Michael Poster: "I’ve always thought of camera angle as a way to promote an 'active' frame or a 'settled' frame. So a tilted camera (fore and aft and/or side to side) is more likely to contribute to an active picture while a level camera helps settle a picture.
"I also find 'level' removes yet another set of decisions that get in the way of the kind of pictures I want to make. As in: should I tilt? fore or aft? side to side? should I zoom in or out? Should the picture be horizontal or vertical? By the time I’m through with all those decisions, I’ve lost the image. I try to shoot level (mostly) I shoot square, I use a 35mm (equivalent) lens. But almost all my pictures are portraits in one way or another so the question of how to shoot unpeopled pictures rarely comes up."
Stan B.: "Tilting the horizon is but another valid tool, that can either make or break a particular photo compositionally—and yes, like anything else, can be overdone.
Stan Banos, Grand Canyon
"Curiously, some who proclaim someone 'anal' because they do not crop, are themselves adamant about level horizon lines. Decades after Winogrand, you still have people who furrow their eyebrows when confronted with a tilted horizon.... Egads!!!"
Craig Beyers (partial comment): "I find I mind when a clear horizon line is tilted slightly as it implies (to me) a lack of concern or carelessness—OK, laziness—quite a bit by the photographer. When it's clearly tilted by choice like the Winogrand example, I know it's an intentional compositional technique, not a mistake, carelessness, or laziness."
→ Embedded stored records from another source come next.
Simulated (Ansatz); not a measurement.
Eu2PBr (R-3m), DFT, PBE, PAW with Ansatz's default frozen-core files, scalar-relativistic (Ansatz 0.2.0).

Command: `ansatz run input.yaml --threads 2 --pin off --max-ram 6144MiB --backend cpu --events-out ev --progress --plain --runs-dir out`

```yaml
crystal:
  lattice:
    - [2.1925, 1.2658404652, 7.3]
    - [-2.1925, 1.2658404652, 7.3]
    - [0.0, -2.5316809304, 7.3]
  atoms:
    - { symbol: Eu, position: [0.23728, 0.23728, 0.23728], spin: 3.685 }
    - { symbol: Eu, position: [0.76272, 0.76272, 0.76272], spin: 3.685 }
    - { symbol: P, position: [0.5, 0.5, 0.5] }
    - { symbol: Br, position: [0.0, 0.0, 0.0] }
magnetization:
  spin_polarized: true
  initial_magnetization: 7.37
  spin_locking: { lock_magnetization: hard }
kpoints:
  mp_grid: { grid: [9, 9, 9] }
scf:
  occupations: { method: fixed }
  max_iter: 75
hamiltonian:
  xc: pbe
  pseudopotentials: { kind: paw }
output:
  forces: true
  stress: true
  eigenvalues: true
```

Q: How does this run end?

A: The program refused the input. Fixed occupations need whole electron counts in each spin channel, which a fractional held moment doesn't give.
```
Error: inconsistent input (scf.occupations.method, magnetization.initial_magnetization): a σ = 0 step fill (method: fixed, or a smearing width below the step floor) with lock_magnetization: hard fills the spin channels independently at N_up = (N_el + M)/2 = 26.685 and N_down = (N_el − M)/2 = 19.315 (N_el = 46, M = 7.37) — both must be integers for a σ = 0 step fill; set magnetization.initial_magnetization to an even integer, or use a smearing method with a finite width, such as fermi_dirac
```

[The full text of partial comments can be found in the Comments section. —Ed.]
brad: "When talking to a younger photographer, who's quite good and a successful pro, the term 'horizon management' was used. I knew what he meant but had never heard the term. He's well educated, and I think it came from his East coast school's photo department. He was saying that among the prerequisites for image-making, you needed to properly master it. I agree...but never thought of it in such an academic sense. I wonder if there's a bot...scrubbing the web collecting photo data for a statistical analysis of Horizon Management Failure? A workshop will surely address this serious issue."
DavidB: "I encounter this issue photographing scenes here in the Southwest—especially the Grand Canyon. Both the North Rim and South Rim of the canyon are not level but gently rise and fall several thousand feet over the length of the canyon. Furthermore, the North Rim is over 1,000' higher than the South Rim so a photograph that includes both will look wrong. Getting the camera level results in tilting horizons—but that's just the way it is."
Michael: "The photo in Stan Banos's comment is a super example of how a tilted horizon can improve a photo's truthfulness. It conveys that feeling of vertigo that you feel (or at least I do) when I suddenly stand on the edge of that awful / awe-ful space, that stupendous drop."
Paul Van: "I have found that using a focusing screen with a grid has helped me immensely to organize both vertical and horizontal lines within the frame. Mostly, I suppose, by giving me a reference line for important elements within the composition."